The following is excerpted from an article by Jen Danziger for Green Car Reports, January 29, 2015. Read the full article here. 

Driving Small Electric Cars in the Real World

Reader Jen Danziger explains what it’s really like to drive a very small battery-electric car year-round in the Midwest.

In the years following my participation in the Progressive Automotive X-Prize, I have watched with keen interest as major car companies introduced electric vehicles into their fleets.

Obsessed with cars since my teen years, I now have a newly-developed nerdy focus on electric cars.

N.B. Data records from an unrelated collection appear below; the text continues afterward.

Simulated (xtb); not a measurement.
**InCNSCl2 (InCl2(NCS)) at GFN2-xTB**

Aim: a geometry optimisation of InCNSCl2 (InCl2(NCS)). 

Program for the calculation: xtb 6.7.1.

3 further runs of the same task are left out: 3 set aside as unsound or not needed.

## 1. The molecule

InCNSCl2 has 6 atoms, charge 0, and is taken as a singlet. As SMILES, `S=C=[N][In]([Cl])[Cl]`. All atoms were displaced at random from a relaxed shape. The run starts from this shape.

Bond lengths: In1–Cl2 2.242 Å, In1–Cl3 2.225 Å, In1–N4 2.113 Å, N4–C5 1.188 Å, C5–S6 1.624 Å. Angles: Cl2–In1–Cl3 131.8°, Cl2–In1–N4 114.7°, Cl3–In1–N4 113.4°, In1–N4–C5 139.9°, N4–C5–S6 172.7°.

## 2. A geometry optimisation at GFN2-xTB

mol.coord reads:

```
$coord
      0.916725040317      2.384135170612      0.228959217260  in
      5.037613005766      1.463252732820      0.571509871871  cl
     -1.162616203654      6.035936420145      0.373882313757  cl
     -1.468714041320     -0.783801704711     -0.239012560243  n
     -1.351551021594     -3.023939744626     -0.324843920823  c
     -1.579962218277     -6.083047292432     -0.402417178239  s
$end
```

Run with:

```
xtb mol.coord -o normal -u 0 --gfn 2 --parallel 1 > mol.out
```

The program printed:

In January 2013, a dealership in Bloomington offered a two-year, $69 monthly lease on the 2012 Mitsubishi i-MiEV. When the news hit the internet, it quickly ran out of cars. Luckily, my local dealership was willing to follow suit and offer a deep discount.  Within days, I was driving a purple i-MiEV for zero dollars down and $156 per month. I had a new car, for little more than the cost of gas for my 2006 Pontiac Vibe. My tiny electric car experiment had begun.

I live in a rural village in central Illinois. My round-trip commute to work is 28 miles, 20 of them on an Interstate highway. I knew this would pose no problem in the summertime.

But taking possession of the i-MiEV in the winter meant I was briefly faced with range anxiety. The i-MiEV displays only bars for state of charge, and the estimated miles remaining can drop rapidly depending on the wind and temperature. The first accessories I purchased for the car were a steering wheel cover and a blanket, because the heater devoured battery capacity while barely warming the cabin. To make my daily commute, I had to bundle up, turn on the seat heater, and cover myself with a blanket. The 16-kilowatt-hour battery pack wasn’t enough to allow the luxury of heat.

I quickly learned that a 120-Volt charging cord wouldn’t fully recharge the i-MiEV overnight.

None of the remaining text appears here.